Monthly Archives: September 2011

This code is a mess. Let’s start from scratch again …


[This was originaly published on #AltDevBlogADay.]

I have heard this sentence a lot of times. And I even said it myself more than once. It is pretty common that programmers want to have a clean and nice code base. They want to be able to understand what is happening at the first glance and they want to have the feeling that the code meets their quality expectations.

I also do.

But there is a serious problem which is often overlooked when we talk about ‘throwing away’ and starting from scratch.

Where is this messy code coming from?

Code does not get ‘messy’ and war-torn by itself. It is also – normally – not the fault of some stupid programmer who has no clue what he is doing. I admit, this might happen from time to time, but I have never worked with anybody who could be attributed like that.

This are the two main reasons for code to become ‘messy’.

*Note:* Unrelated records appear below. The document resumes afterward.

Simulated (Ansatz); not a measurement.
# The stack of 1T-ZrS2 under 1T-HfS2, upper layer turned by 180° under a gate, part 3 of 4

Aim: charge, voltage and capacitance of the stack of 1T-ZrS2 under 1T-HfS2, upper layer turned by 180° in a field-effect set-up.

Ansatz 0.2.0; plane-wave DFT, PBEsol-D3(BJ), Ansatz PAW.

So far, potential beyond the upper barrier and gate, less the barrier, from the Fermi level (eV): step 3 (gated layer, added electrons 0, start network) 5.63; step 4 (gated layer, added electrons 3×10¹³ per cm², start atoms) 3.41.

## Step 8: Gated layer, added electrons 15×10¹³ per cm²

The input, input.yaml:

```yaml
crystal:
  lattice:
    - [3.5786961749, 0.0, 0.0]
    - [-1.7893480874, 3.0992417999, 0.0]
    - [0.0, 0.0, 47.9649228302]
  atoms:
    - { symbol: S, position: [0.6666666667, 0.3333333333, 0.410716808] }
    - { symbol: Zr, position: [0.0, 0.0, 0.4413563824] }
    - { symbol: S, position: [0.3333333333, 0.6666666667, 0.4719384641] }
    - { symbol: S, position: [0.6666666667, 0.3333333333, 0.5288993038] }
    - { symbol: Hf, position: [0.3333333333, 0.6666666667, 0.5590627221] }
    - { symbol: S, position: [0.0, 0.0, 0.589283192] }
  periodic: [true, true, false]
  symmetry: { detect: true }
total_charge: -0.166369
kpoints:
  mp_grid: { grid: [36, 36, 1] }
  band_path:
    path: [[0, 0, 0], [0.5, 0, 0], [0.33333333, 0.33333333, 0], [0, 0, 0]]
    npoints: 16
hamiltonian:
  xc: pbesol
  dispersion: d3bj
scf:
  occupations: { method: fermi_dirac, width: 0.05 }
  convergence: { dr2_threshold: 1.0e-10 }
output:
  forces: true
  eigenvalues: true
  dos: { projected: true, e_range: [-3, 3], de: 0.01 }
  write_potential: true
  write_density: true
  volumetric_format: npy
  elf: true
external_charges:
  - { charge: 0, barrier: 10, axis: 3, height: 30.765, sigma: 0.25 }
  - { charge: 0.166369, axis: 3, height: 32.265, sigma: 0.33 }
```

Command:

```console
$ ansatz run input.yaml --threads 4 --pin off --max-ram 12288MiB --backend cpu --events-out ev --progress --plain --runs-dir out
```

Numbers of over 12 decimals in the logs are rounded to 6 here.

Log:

Bugfixes and the handling of corner-cases

There are lots of issues that are found and fixed during the lifetime of a code base. All the small and big fixes sum up to code, that is not really what one would call ‘clean’. But this does not mean, that the code is bad. I would even say it is exactly the opposite of bad. The functionality is tested, proven and able to handle real-world data thrown at it. This ‘messy’ code is your safe haven and you can rely on it doing what you would expect.

Design/Focus changes

The code was written under different base assumption, which are not valid any more. Design or focus changes forced a strong shift and required the code to adapt in ways that were not really fitting its original design. This leads pretty fast to code, which is hard to understand as a whole and therefore hard to maintain. The additional complexity introduced by this can even spread into the toolchain, which makes the also the life of the user of the system miserable.

What to do with the mess?

The most important thing, is to realize, why the code is in the shape it is. It is crucial, that this is approached with the right mindset. You always should assume, that the implementation, the bugfixes and the extension of the code was done by someone, who had a clear picture of what is going on and a clear understanding of what needs to be done. It might sound obvious, but always assume the best knowledge and the best intent. Then you are able to judge the code objectively.

When you know in which state the code really is and when you understand all the interdependencies, you can make your decision on how to refactor it.

If there is no serious flaw in the design and it was not developed with different base assumptions and a different goal then what it has grown into, you should really think twice if you want to change it at all. Is there really a pressing reason to change it? Your decision should be not based on how much you like the code and how you judge the ‘elegance’ of the solution. The sole reason for the existence of the code is to deliver a specific functionality. And if this functionality is not suffering from the ‘ugliness’, don’t put it on stake. Accept the fact, that it might be not perfect, but it does the job. In the end, we are not writing code for the sake of writing code. We are building software. If the software functions properly, we did our job well. No one cares if there is code somewhere that does not adhere to the personal standards of a programmer, right?

Should you realize, that the code was developed with different requirements and was afterwards altered to somehow mirror the changes that happened to this requirements, the situation might be a bit more complicated. But even then, you need to keep in mind, that even this code is not necessarily shitty.

Whatever you think the right action is … throwing away the code is mostly the wrong one. We are always tempted to start from scratch, because we love to implement things and it is the most fun if you have a clear start. It is also by far easier to write new code, than to read old one.

But no matter how hard you try, you will be doomed to fix all the small bugs, issues and corner-cases later on again. All the things, that has been fixed for the existing code already need to be found again by the QA and fixed by you. There is no way you can fix all these issues on the fly, while re-implementing the functionality. Because of that, even a crappy implementation that was around for some time, has proven its right to exist and should therefore be refactored, rather than thrown away. You want to keep as much of the juice, that made the code do it’s job, as possible. And usually there is enough of it worth saving.

Conclusion

The last motorcycle I had, was over 15 years old. It had a lot of small quirks, but I knew every single one of those. I knew how she behaved in every situation. I knew how to handle her when riding in different weather conditions. I could do the service while being drunk … with closed eyes.

The same is valid for old, ‘messy’ code. It is not beautiful, and has its scratches and it’s quirks. But you know them, and you know how to use the code to get your job done. Everything you need to be able to do, has been done already. You can rely on it, to do what you expect.

Do not throw away this intimate relationship just because of aesthetic reasons. The new one will also have it’s issues and problems, but you first need to find all of them and learn how to handle them.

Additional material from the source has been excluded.